Reviewing Agreements 101
1. You’ve heard it before: Get it in writing. No exceptions. All terms should be expressly stated in the agreement, in detail.
2. Make sure the parties to the agreement are properly identified. You can save yourself a lot of trouble by checking the proper name of the other party and making sure it gets cited correctly in the agreement. If the party’s name is “Dry Cleaner, Inc.”, just “Dry Cleaner” won’t do it. You can check the names of New York entities in the searchable database of the Department of State, Division of Corporations .
3. Insist on simple, easy to understand language. If someone with no knowledge of your particular situation does not understand the meaning of the provisions of the agreement, chances are, there will be ambiguities and conflicts later on in the life of the agreement. If necessary, have a person review the agreement who has no knowledge of law or the particular subject of the agreement.
4. Agreements drafted by lawyers often start with “whereas” clauses which attempt to summarize the content of the agreement. Notwithstanding, all terms and provisions of the agreement should be in the body of the agreement and not only in the “whereas” clauses.
5. Review the agreement for consistency and completeness. Think of possible scenarios that could take place in the course of your relationship with the other party and investigate the outcomes under the agreement. This process often unveils gaps or inconsistencies that should be fixed.
6. Review the agreement for mutuality. If a provision offers some benefit or remedy to the other party, consider whether it would be fair to include the same benefit or remedy for you.
7. Make sure all definitions used in an agreement are used consistently and correctly.
8. Unless all the parties to the agreement are in one state and the subject matter of the transaction takes place exclusively in the same state, agree on a law to govern the agreement, for example: “This Agreement shall be governed and construed in accordance with the laws of the State of New York.”
9. Agree on the kind of dispute resolution and the place of dispute resolution. For example:
“Any dispute, controversy or claim arising out of or relating to this Agreement shall be finally settled by arbitration in New York, New York, by a single arbitrator in accordance with the Commercial Arbitration Rules of the American Arbitration Association then in effect. Judgment upon any award rendered in such arbitration may be entered in any court having jurisdiction.”

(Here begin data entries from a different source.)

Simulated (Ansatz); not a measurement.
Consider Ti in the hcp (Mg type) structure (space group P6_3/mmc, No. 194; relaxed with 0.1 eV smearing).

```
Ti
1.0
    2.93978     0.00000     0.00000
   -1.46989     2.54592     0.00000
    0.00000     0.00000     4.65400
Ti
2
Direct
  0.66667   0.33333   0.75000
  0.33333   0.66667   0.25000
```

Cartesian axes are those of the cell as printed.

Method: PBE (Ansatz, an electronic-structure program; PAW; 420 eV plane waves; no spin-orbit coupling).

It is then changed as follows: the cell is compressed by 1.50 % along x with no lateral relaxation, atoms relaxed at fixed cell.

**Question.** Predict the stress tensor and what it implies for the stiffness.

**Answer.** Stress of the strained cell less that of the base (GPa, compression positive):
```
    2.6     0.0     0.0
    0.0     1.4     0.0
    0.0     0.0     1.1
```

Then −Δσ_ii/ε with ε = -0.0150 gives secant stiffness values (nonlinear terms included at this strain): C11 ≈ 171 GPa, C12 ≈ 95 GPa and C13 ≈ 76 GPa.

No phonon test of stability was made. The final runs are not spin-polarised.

10. Make sure the agreement is properly executed. Your signature and the signature of a person who is authorized to sign on behalf of the other party must be on the signature line of the agreement. If the agreement contains language such as this:
“the parties may execute this Agreement in counterparts, each of which is deemed an original and all of which constitute only one agreement, “
it is ok if you sign one copy of the agreement and the other party signs another copy of the agreement. Both copies together will constitute the binding agreement. Faxed copies are ok initially, but you should insist on receiving executed originals shortly after execution by facsimile.